Gaining Permission to Survey is Critical to Complete Projects in a Timely Manner and Safely
Why the concern about permission to survey? There are several key issues which include, but are not limited to, breaking the law by trespassing and the ability to compete projects in a timely manner.
Before discussing the two concerns listed above, let’s discuss the three primary types of property/land to be surveyed.
Most of us in the Oil and Gas industry think of property/land as being federal, state, or private. In the case of government owned property/land the federal government also owns the mineral rights as well. The Bureau of Land Management (BLM) is one of four government agencies that manage various government owned property/land. The BLM manages government owned properties that contain mineral rights. For state owned property it also owns the mineral rights. Private landowners may or may not own the mineral rights within their property.
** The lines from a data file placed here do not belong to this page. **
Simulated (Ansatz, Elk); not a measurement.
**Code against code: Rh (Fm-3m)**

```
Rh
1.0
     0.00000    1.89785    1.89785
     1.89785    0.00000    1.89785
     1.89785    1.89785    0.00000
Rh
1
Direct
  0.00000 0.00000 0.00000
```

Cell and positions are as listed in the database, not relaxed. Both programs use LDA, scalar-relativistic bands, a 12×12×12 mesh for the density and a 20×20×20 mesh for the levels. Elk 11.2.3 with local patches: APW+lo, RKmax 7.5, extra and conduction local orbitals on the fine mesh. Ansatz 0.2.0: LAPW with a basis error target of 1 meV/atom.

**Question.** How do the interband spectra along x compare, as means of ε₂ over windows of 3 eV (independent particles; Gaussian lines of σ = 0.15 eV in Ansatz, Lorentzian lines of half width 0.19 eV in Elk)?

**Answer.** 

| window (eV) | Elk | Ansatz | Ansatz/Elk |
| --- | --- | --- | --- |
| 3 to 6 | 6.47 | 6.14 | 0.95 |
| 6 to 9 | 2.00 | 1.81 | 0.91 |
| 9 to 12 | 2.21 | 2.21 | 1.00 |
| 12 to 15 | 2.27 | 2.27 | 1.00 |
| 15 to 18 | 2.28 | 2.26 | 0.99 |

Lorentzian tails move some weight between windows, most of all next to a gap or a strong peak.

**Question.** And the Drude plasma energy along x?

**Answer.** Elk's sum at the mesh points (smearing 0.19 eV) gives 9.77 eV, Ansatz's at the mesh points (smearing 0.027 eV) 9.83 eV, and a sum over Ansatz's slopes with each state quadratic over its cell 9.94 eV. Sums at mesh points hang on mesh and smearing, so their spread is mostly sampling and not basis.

If a private landowner owns only the surface rights and not the mineral rights that also creates challenges to gain permission to survey for several reasons. One point to consider is that the landowner typically has very little incentive to allow people on their property because they are not participating in a well or wells that will be drilled and produced. So, many times, by virtue of a signed Surface Use Agreement, or SUA, the landowner knows a survey will be performed at some point, just not the exact date….which could be weeks or months after the Landman’s contact with the landowner. From the operator’s standpoint, some think a signed agreement or SUA means the surveyor has permission….maybe yes and maybe no…it depends. Those two words “it depends” can be the most frustrating words when it comes to business and project management. Another time on that saga.
The first point to consider is that once the operator gives us the survey request with instructions, one of our first questions back to them is “Do we have permission to survey?” Upon asking that question, we get a multitude of responses, such as:
“Yes, I talked to the Landowner yesterday, they know you’re coming”.
“Yes, but let me call the Landowner and let them know you’re coming”.
“Yes, but call the Landowner when you’re going out”.
“Uh, I don’t know…. good question, let me check on that”….and sometimes we don’t have permission and the staking is delayed.
Again, no survey crew wants to be on a landowner’s property without permission…it’s trespassing in most states. Also, you may catch a landowner on a bad day and it’s typically not an enjoyable experience for something that is completely controllable.
A second point to consider is that timing and schedule are always major factors in achieving successful completion of a project. Therefore, communication across the entire project regarding the surveyor’s role, and the time required to seek and receive permission to survey, is essential for successful completion of a project as well.
Pipeline construction is a good example of the importance of timing and schedule. When starting a pipeline project of any distance, say 7 to 50 miles or beyond, it is also important to get permission for the field survey approved in the order of the proposed pipeline route starting from point mile zero to the endpoint of mile 50. Why? The field survey work can jump back and forth as needed between portions of the proposed pipeline route and adjust data as the project moves along.
However, the customer MAY have time specific deliverables which may require the field survey work to be completed starting at mile 0, mile 1, mile 2 and sequentially to allow for timely delivery of drafting or engineering data for example. Conversely, waiting until the end of the project, then allowing survey sync up of all field data and THEN submitting the deliverables to be produced creates a HUGE disconnect on customer expectations. As we know, not meeting a customer’s expectations creates disappointment and an unhappy customer. It’s an unforced error on the customer’s part for not getting ALL the Landowners permission to survey and a missed opportunity by the Surveying service provider to provide critical success factors for the project.
There are other options to consider to gain access to property/land to allow a survey to be completed.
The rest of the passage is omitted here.